Partners Group’s management fee income grew almost 30 percent last year, a level the firm labelled “disproportionate” due to its closing of flagship funds over the year, including €6 billion for Partners Group Direct Equity 2016 Fund.
The firm racked up more than SFr1.2 billion ($1.25 billion €1.02 billion) in management and performance fees, with performance fee growth rising from SFr294 million in 2016 – itself a threefold increase – to SFr372 million last year.
The amount set aside as compensation for employees in its performance fee pool was around one-third lower than 2016, which the firm attributed to “a shift in the investment mix towards higher volumes deployed in credit markets (which have a reduced potential to generate performance fees).” The size of the performance fee pool varies year to year and consists of up to 40 percent of projected performance fees from the firm’s investments in that year. Across the firm’s asset classes the stand-out performance fee rise was in infrastructure, where fees increased from SFr8 million in 2016 to SFr71 million last year.
The firm’s highest=paid employee last year was its 36-year-old head of private equity, David Layton, who took home more than SFr4.8 million. His income surpassed the firm’s co-chief executives Andre Frei and Christoph Rubeli, who were paid just under SFr4 million, SFr3 million less than the previous year. Layton, who is based in the firm’s Denver headquarters, became sole head of private equity last year, after Stephan Schäli became chief investment officer.
The firm also outlined a shift in the compensation structure for its seven-strong executive committee, which includes Frei, Rubeli and Layton. This group will no longer benefit from the ‘Management Carry Plan’, which sees a portion of the firm’s potential future performance fees from investments ‘pre-allocated’ to investment professionals. Instead, this group will see a portion of their remuneration tied to a new ‘Management Performance Plan’ which consists of an option-like component focused on the firm’s share performance, and a performance fee component dependent on value being created in the underlying investments.

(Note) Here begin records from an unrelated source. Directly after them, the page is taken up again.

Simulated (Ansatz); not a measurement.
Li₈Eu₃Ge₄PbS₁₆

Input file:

A spokeswoman for the firm said that achieving one component but not the other will result in no payout and the change is intended to ensure strong alignment between management and investors.
The firm says that while it expects management fees to continue to grow alongside assets under management in the coming year, it expects lower late management fees – those paid by late-coming investors to a fund – and believes that the growth seen last year will not be repeated.
Last year the firm merged its primary and secondaries teams to enable it to be more of a one-stop-shop for investors.